In these serial aesthetic entertainments, the viewer stand-in is generally a plucky heroine who bristles at the societal restrictions of the era. “Costume dramas largely target female audiences and they target a sense of pure nostalgia for a history that never was,” Sullivan explains of not only historical television but film and novels. “One that is prettier, easier and one without consequences. It imprints contemporary values onto an imagined past to suggest that problems are easily solved.”
Even with below-stairs characters, the harsh realities of the era are cheerfully rendered with exquisite costumes beautifully shot, “usually from a bourgeois, if not elite, privileged perspective. That escapism treats the past as uncomplicated.
“There isn’t a whole heck of a lot of specificity because what costume dramas allow us to do so well is unmoor ourselves from historical specificity,” she adds. “Ask anybody who watches these what else was going on in the Edwardian era to connect three historical dots — it ain’t gonna happen.
“But the real beauty of the costume drama is that it prettifies the past, and creates a nostalgic longing for a time when all we did was wear beautiful clothes,” Sullivan says, calling the effect of the elaborate production and costume design “a disconnected otherworldliness that allows you not to feel grounded in social, political, economic conflicts and inequalities.”Another theory is that as we inch into the teens, the late Edwardian era is long enough ago to be exotic, but still near enough so as to be recognizably modern. The shifting times — on the brink of war, of female emancipation, of film — speaks to another era of technology and communication that’s unfolding now. There are parallels to concerns of identity, not unlike the spate of American Westerns set in the late 1800s, which were enormously popular in the 1950s and capitalized on righteous patriotic sentiment. And in the wake of the fairytale Charles and Diana wedding, Britain was primed to be swept up in the fictional aristocratic life between the wars of Brideshead Revisited, which aired in 1981.

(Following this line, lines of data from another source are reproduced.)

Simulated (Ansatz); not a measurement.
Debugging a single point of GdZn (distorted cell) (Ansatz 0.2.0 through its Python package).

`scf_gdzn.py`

So it’s zeitgeist, then? Hardly. For every argument of cultural relevance, you could argue budgetary considerations: Those Westerns were cheap and easy to make (just head to the middle of nowhere with a bagful of 10-gallon hats, some chaps and a few horses). They were cheaper than the extensive cast of the current how-the-other-half-live genre —all those footmen and parlour maids! Although the latter is admittedly still cheaper to costume than Elizabeth I’s Tudor England milieu.
When I spoke with Downton-loving designer Anna Sui last fall, we digressed into a conversation about why that period, along with Sui’s beloved 1930s, continues to have such appeal. “It seemed like a last hurrah,” she said of the high-society screwball comedies and backstage musicals that were a disconnect from the realities of the Depression.
“I think that usually when times are hard, when there’s not only the economy but also the fears that are going on today, people retreat to a past when they feel there was more of a safeness. All those 1930s movies,” she continued, “talk about the way things had always been and nobody thought it would end. But it all did,” Sui added.
That said, “women are very knowledgeable that what they are doing is an escapist fantasy,” Sullivan admits: “And I’m as soapy as the next person — I love Gone with the Wind and watch it every time it comes on TV.”
Speaking of the 1930s, Love in a Cold Climate is next on my stack of period dramas. But while a two-parter in 2001 starred the lovely Rosamund Pike, it’s the longer original adaptation of Love in a Cold Climate that I’ve been waiting for since it first aired 30 years ago. (The eight-episode mini-series produced by the BBC in 1980 and later shown in North America on PBS Masterpiece.) All 405 minutes of it finally came out as a DVD box set last month.
Adapted from Nancy Mitford’s two bestselling novels, it concerns the bright young things of the posh Radlett family, between the wars. It is set at Alconleigh, a stately country manor modeled on the Mitfords’ own home, Batsford Park, and, as any good costume drama must have its grande dame, stars a fortysomething Judi Dench as Aunt Sadie.
“We end up telling these stories of very difficult histories, but through the prettiest lens,” Sullivan reminds me, as I slip into a reverie telling her about the series. “Usually through that of the colonial overloads,” she cautions, before one last guffaw, “but oh, the clothes!”
Put another way: “How lovely — green velvet and silver. I call that a dream, so soft and delicious, too,” Mitford wrote of one of her Cold Climate ladies. “She rubbed a fold of the skirt against her cheek. ‘Mine’s silver lamé, it smells like a bird cage when it gets hot, but I do love it. Aren’t you thankful evening skirts are long again?’ ”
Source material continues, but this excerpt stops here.